Nath Earns Top Humanities Award

Philosophy Professor Wins Whetstone/Seamon Faculty Development Award

Dr. Rekha Nath

Dr. Rekha Nath

Dr. Rekha Nath, a professor in the Department of Philosophy, was awarded the Whetstone/Seaman Faculty Development Award by the Alabama Humanities Foundation (AHF). The AHF and the David Mathews Center for Civic Life will host a symposium June 26 to recognize Nath’s achievement as well as engage the public on issues of civic life.

Nath won the top award by submitting an essay to the AHF’s biennial essay competition open to all non-tenured humanities scholars from Alabama colleges and universities. A jury of humanities scholars selected the top six essays that addressed the topic “Overcoming Polarization toward Building a Common Future.” Nath’s winning entry will be published in AHF’s online journal, Alabama Humanities Review, and she will receive a $3,000 scholar development grant.

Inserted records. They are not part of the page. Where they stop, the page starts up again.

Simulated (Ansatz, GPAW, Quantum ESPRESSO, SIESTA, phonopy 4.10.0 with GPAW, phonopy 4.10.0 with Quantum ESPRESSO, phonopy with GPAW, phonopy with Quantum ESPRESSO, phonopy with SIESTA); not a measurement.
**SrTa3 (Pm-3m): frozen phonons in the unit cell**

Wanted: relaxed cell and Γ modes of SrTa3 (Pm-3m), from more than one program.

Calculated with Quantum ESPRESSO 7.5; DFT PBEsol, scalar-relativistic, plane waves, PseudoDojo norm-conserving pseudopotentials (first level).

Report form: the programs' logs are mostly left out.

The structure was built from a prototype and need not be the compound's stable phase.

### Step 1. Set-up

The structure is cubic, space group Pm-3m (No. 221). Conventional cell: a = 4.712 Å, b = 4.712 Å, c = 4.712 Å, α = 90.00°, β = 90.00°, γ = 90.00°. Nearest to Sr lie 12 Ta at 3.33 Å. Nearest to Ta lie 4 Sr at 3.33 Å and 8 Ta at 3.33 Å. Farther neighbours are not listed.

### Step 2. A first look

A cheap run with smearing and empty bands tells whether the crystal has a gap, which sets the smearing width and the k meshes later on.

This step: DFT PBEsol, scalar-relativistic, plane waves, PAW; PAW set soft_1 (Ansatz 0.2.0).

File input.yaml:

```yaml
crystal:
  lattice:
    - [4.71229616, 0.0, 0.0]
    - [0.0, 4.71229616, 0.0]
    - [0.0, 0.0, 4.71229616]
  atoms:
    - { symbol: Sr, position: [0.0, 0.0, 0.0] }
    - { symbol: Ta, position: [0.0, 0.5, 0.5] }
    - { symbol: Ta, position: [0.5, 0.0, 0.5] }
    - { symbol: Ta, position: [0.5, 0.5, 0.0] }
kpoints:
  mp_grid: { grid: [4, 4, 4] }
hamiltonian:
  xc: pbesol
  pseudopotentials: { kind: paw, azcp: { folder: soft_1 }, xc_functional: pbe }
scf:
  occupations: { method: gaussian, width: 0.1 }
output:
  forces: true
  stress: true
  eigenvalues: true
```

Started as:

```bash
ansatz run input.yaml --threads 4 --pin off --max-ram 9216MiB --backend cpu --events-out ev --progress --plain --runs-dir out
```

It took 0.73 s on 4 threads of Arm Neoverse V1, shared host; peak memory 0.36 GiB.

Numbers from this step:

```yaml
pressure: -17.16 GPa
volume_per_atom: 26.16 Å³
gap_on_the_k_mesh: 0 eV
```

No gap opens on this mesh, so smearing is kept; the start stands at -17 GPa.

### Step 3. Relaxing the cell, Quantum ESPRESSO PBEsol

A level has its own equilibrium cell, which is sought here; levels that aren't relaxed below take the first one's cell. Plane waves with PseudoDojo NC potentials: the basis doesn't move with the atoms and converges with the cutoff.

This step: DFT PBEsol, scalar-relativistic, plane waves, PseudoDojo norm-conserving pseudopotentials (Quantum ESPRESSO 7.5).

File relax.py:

Nath’s essay, “‘Overcoming Polarization: Why and How?” outlines ways polarization can be helpful and harmful, but she points toward a notion of shared responsibility as key to overcoming it. As she states in her paper, there is value in disagreement. “Where perspectives clash, the parties to a disagreement may engage in a process of collective learning and profit from their differences,” she writes. In the essay, she concludes that finding common ground and working in concert with one another while respecting the differences is the way to navigate through these social entanglements.

Her essay is part of a larger research project involving social justice. In her research and teaching, Nath has integrated philosophical theorizing about social justice with on-going practical concerns that face society. She has accomplished this by developing a service-learning course with local community organizations. Nath says she plans to use this grant money to support continued research and curriculum development on topics in social and political philosophy.

The 2013 Whetstone/Seaman Symposium, which will be held in UA’s Ferguson Theater from 9 a.m. to noon, is open to the public. In addition to the recognition of the winner of the Whetstone/Seaman award, the symposium will serve as an opportunity for public deliberation on the topic, “Shaping Our Future: How Should Higher Education Help Us Create the Society We Want?”

Additional speakers at the symposium include Chris McCauley, executive director of the David Mathews Center and Mark Wilson, director of Civic Learning Initiatives, College of Liberal Arts at Auburn University.

The Whetstone/Seaman Faculty Development Award is funded by Dr. Bob Whetstone; his wife, Janelle Whetstone; and his sister, Janet Seaman and aims to engage emerging scholars in the state in promoting humanities throughout the state.